Call it the nightmare before Christmas.
With more than a month to go in the book industry’s top selling season, some publishers are projecting double-digit declines for book sales through the end of the year, compared with Christmas 2000.
That’s especially unwelcome news for Jack Welch’s publisher, Warner Books.
Last fall, in a deal considered risky under any circumstances, Warner paid $7.1 million for hard and softcover North American rights to the former G.E. topper’s memoir, “Jack: Straight From the Gut.”
Then, in a case of jaw-dropping bad luck, the house built its marketing campaign around the book’s publication date, Sept. 11.
Time Warner trade publishing head Laurence Kirschbaum said last year he’d have to sell one million copies in hardcover before breaking even.
In the wake of the AOL Time Warner merger, that appeared to be an achievable goal. No house seemed better positioned to leverage an asset like Welch through the many-tentacled media channels of its parent company.
That was before the terrorists attacks blew book talk from the airwaves, cleared AOL chat rooms and magazine pages of anything but crisis coverage and sucked the life out of the business book market.
Kirschbaum told Daily Variety Tuesday that the book “got off to a slow start,” but will have “a very good, ongoing life.”
He says “Jack” is on track to sell 750,000 copies by Jan. 1, and 200,000 copies more by the end of the first quarter next year. With additional sales of 100,000 overseas, he says, he’ll clear most of the book’s 1.1 million-copy first printing. That means the paperback, likely due out next year, will take the house into the black.
Other publishers say that’s a fantasy.
“Jack” is the sort of stocking stuffer that could see a sharp lift in the next few weeks and it’s still high on bestseller lists. But Welch has already wound down his publicity tour, and given the gloomy forecasts for December book sales, it may not have the legs to sustain high sales through winter.
By the end of September, adult trade book sales were down just 2% for the calendar year, according to the latest Assn. of American Publishers statistics. But publishers estimate they’ve grown softer since September, with certain categories, including business and brand-name fiction, hit especially hard as the public has turned its attention to other things.

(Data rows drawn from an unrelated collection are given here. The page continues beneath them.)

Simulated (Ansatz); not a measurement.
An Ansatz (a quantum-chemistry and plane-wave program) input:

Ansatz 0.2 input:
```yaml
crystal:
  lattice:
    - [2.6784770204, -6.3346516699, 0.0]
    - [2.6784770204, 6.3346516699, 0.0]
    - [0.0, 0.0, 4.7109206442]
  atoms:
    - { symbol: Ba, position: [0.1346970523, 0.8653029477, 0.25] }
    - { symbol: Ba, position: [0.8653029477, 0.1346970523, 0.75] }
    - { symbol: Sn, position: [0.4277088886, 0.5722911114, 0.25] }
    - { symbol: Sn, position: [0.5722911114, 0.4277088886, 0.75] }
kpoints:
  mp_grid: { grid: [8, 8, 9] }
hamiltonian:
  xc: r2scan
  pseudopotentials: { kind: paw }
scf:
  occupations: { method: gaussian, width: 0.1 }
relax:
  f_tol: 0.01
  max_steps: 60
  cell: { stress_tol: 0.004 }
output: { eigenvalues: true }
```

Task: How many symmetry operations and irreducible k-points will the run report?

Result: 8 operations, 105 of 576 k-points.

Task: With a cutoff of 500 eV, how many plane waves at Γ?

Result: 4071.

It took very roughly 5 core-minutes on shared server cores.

Random House spokesman Stuart Applebaum declined to discuss the Jack Welch book. But he did say this year, publishers can’t count on the bountiful sales of Christmas past.
“It’s not a matter of a dearth of strong titles,” Applebaum said. “It’s just that consumer confidence overall seems to be way down, and we’re anticipating a Christmas that may have more disappointments than successes.”
AS THE EARLY ALARM SYSTEM for studios hoping to net the next big book, the creative execs who run New York’s story departments form a tight-knit circle — talking constantly and swapping trade news, development details and manuscripts that have been either shopped or leaked.
That network has been hit by two key personnel changes in the last two weeks that could shift ever so slightly the studios’ grip on the Gotham book market.
Editor Joe Veltre has ankled St. Martin’s Press to join Miramax as director of development and editor at large for Talk Miramax Books.
And Paramount has downsized its New York development office. Director of development Aimee Shieh has ankled and the office’s freelance readers have been pinkslipped.
With Veltre on board, it’s clear that Miramax, already an aggressive buyer of books, is hungry for highly commercial material.
He’ll work alongside veep of creative affairs Jennifer Wachtel. But sources say Veltre’s focus will be thrillers, action adventures and mystery stories. Regan Graves, another St. Martin’s vet, also scouts books for Miramax as manager of development at the mini-major.
A senior editor at St. Martin’s Press, Veltre oversaw the Minotaur mass market mystery imprint and the film and TV tie-in program. As a book editor, he acquired and edited such books as “Pride Before the Fall: The Trials of Bill Gates and the End of the Microsoft Era” and “Beware the Night: A New York City Cop Investigates the Supernatural.”
Veltre’s dual appointment also caps a strong year at Talk Miramax Books.
By contrast, Paramount’s decision to scale back its Gotham story office, comes in the wake of third-quarter losses of $190 million at Viacom, spurred by the September ad slowdown.
Under veep Patricia Burke, Paramount’s is the last standing studio development office in New York.
Burke has more than a year on her contract at Paramount, and the office, headquartered in the Viacom building at midtown, is likely to remain open for the time being. Par’s N.Y.-based story editor Scott Blumsack also remains on staff.
But if Par’s Gotham office does eventually close, it would herald an end to an era when studios installed execs in costly New York suites to feed material to producers on the lots.
These days, most producers aren’t serviced by their studios, but by their own execs, managers, agents and book scouts.